Six months ago, David Klement and Steve Stevens were looking for jobs in classified ads and on Internet job boards.
In January, they will sit in judgment of two of the largest utility rate cases in Florida history as the newest members of the Public Service Commission, the five-person utility regulatory board.
Klement, a former Bradenton journalist who headed a think tank in Sarasota, and Stevens, an accountant and bar owner from Pensacola, were the surprise appointments to the PSC in October by Gov. Charlie Crist amid a whirlwind of controversy at the agency over whether regulators were too close to utilities.
Progress Energy has asked for a $500 million rate increase and Florida Power & Light has requested a $1.3 billion increase in its base rates.

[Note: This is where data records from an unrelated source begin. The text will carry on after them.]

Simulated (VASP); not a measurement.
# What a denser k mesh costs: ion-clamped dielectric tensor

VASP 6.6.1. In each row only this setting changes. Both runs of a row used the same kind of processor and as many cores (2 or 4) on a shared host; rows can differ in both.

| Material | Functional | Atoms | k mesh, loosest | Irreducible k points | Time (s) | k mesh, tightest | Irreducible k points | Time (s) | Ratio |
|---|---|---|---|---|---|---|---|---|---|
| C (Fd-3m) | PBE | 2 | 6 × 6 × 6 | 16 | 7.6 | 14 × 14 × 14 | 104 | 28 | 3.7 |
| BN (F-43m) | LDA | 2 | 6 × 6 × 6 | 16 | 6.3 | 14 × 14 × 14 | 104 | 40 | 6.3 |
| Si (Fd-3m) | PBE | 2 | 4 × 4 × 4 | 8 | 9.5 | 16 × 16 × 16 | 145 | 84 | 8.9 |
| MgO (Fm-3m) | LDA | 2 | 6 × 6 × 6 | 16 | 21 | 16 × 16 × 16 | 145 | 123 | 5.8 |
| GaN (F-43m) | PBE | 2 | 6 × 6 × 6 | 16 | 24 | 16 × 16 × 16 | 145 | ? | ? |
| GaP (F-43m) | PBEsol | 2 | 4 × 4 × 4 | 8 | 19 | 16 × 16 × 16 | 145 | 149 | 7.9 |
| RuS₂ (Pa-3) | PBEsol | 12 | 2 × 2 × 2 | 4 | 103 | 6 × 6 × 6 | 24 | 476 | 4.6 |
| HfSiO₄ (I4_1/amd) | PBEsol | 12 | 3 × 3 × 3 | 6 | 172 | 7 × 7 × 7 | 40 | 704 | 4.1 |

The stakes are high. It is the first time since 1985 that the state panel has decided a major rate case. The ruling will shape the future of energy investment in Florida and have a multibillion-dollar impact on the future operations of both companies.
Neither Klement nor Stevens expected to make the cut when they applied in June. Most previous commissioners have had ties to the PSC or the utility industry and the support of influential legislators.
Klement, 69, says he was a "wild card" among the six candidates presented to Crist, although his two local congressmen and three state legislators wrote letters of recommendation.
Stevens, 44, said he was "truly surprised" to be called for an interview.
But for Crist, they were the only two candidates with two important qualities: They hadn't worked at the PSC and they had no ties to the utility industry. That's why, the governor said, he picked them for the $133,000-a-year, four-year term that begins Jan. 2. He said it was time to "clean house."
"I wanted people who had little or nothing to do with some of these issues, who could get a new look and a fresh start," Crist said.
Klement and Stevens must hit the ground running. Both say they have spent hours listening to testimony from rate case hearings and wading through stacks of documents. The votes are scheduled for Jan. 11 for Progress Energy and Jan. 13 for FPL.
Klement says 32 years as editorial page editor for the Bradenton Herald and writing more than 10,000 editorials prepared him well. "You have to get it right away, do the research you need, and produce something cogent by deadline," he said. "With weeks and weeks to prepare, as I will have, including the holidays, I'll be up to speed."
Klement retired from the newspaper in 2007 to become director of the University of South Florida's Public Policy and Leadership Institute. He stepped down for the PSC job.
Stevens, the former budget director for Escambia County Sheriff Ron McNesby, also says he will be ready.
"I will listen to both sides, take the information from staff, put it all together and make my decision," he said.
Klement started the job early, picked by Crist to fill the last two months of Commissioner Katrina McMurrian's term after she resigned when the governor didn't reappoint her. After two days on the job, he voted with the rest of the PSC to delay the rate case until January and wrote a 2-1/2-page summary justifying his decision.
Both Klement and Stevens have already found themselves defending their qualifications for the job. After taking office, they must be confirmed by the Senate in the spring. Both said they are aware that their confirmations could be opposed by the utilities.
Stevens, the former president of the Florida Institute of Certified Public Accountants, has faced rigorous scrutiny. Within hours of his appointment, he found himself being criticized by bloggers and others over drink promotions at the college bar he owns with a partner.
Rick's Cabana caters to students at the University of West Florida and Pensacola Community College and promotes "bladder bust" contests and other drinking games. One patron posted Internet pictures of her "Dominatrix" birthday party held at the bar.
Stevens, who has a real estate license, said the promotions are the bartenders' ideas.
"I'm not going to micromanage it," he said.
Stevens called the bar a legitimate business with 22 employees.
"When we first bought it, there were some things we needed to do to clean it up, and we've done a lot of that," he said.
The business has the support of his mother, wife and kids. "They know it's not a strip club," Stevens said.
Crist defended Stevens, noting that his own grandfather once owned a bar. "What's wrong with owning a small business?" Crist said. "He certainly will be aware of the cost of his utility bill."
Crist, who has consistently opposed any increase in base rates for the utilities, said he is unlikely to back down. He also believes Klement and Stevens will make their own decisions.
"I am confident they will use their independent analysis to have a policy that is fair and honest and best for the people," Crist said.